But the big one...well it's to do with this bloody 'Trinity' thing, isn't it?
With yer Superman and yer Batman you've got characters who've had wildly different takes over the years, but somehow all those takes combine together to function as one symbol. You've written convincingly about this yourself.
'Batman' has a meaning beyond, "This specific Batman right now" and 'Superman' has a meaning beyond, "This specific Superman right now." It's not that the differences between the iterations can be easily glossed over or reconciled...it's that having those differences there makes the 'Batman Myth' and the 'Superman Myth' bigger and stronger.
It's not like that with Wonder Woman. There isn't a 'Wonder Woman Myth' or a 'Wonder Woman symbol' that stands for or means anything substantial. Nothing that transcends specific takes. The Marston character and the Post-Perez character aren't part of a larger whole in the way Adam West and the Dark Knight are. They're just two totally different women in the same underpants.
"So?" you may very well say. And you'd be right to say it. Nobody goes around expecting there be some weighty, cross-cultural, transcendent symbology of Deadpool or Haunt in order for those characters to sell.

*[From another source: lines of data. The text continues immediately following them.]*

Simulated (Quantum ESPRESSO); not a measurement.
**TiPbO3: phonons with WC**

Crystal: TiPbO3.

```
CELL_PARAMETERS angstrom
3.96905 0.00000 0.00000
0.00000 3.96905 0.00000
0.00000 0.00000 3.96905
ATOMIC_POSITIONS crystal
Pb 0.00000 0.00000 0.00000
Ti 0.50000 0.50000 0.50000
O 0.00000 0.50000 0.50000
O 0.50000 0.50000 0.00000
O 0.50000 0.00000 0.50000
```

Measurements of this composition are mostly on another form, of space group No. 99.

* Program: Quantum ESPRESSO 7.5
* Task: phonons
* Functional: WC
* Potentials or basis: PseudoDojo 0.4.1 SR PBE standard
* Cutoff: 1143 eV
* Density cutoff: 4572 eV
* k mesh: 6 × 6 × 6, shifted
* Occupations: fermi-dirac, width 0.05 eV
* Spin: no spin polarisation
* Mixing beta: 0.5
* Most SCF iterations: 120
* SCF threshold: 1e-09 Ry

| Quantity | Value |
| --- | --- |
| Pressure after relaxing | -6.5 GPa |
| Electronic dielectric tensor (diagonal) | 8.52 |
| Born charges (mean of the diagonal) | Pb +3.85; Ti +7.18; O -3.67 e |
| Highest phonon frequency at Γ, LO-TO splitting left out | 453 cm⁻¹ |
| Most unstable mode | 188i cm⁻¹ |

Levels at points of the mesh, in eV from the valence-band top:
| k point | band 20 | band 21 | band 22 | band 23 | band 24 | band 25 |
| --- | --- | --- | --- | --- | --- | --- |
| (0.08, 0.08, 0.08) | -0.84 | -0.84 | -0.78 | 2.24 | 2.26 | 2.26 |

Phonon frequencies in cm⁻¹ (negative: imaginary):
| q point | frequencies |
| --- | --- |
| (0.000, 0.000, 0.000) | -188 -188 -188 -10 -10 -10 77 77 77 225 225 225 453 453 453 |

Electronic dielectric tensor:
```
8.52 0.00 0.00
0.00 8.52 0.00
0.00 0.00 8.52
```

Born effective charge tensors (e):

But Wonder Woman's THE superheroine. She's part of the Trinity. That you can't tell a It's a Bird or a Whatever Happened To The Caped Crusader about her is a problem. That she only exists as unconnected fragments is a problem. She's presented as the third term in some sort of symbolic system...where the other two terms carry huge symbolic weight and she carries none. That there are no 'classic' Wonder Woman stories is no coincidence.
There's two ways to go, really. She either needs a drastic icon-ectomy... Demythologise her right down until she's as much 'Just People' as a Buffy or a Natasha Romanoff and can stand just on the strength of how she's written as a character... or otherwise all this gubbins needs to be somehow synthesised and integrated into an icon that works.
Zatanna_Zatarra
you put NekoTalim at the same pub table as Grant Morrison and Naomi Wolf
Fixing Wonder Woman is going to have to be put on the back-burner for a while. Making this happen is now our top priority. Go, go go!
Quote:
Who's this, then?
That's be Angela Carter, that would.
Arch-practioner of deconstructive feminism and sadistic erotic fantasy. Imagine...oooh, I dunno, if Buffy Season Six had been written entirely by an unwavering literary genius. A bit of a reach i know, since Buffy Season Six is a very long way away from unwavering literary genius...but if you can imagine what it'd might have been like if it was, then you're close to imagining Carter.
She'd have this all sorted out in about quarter of an hour.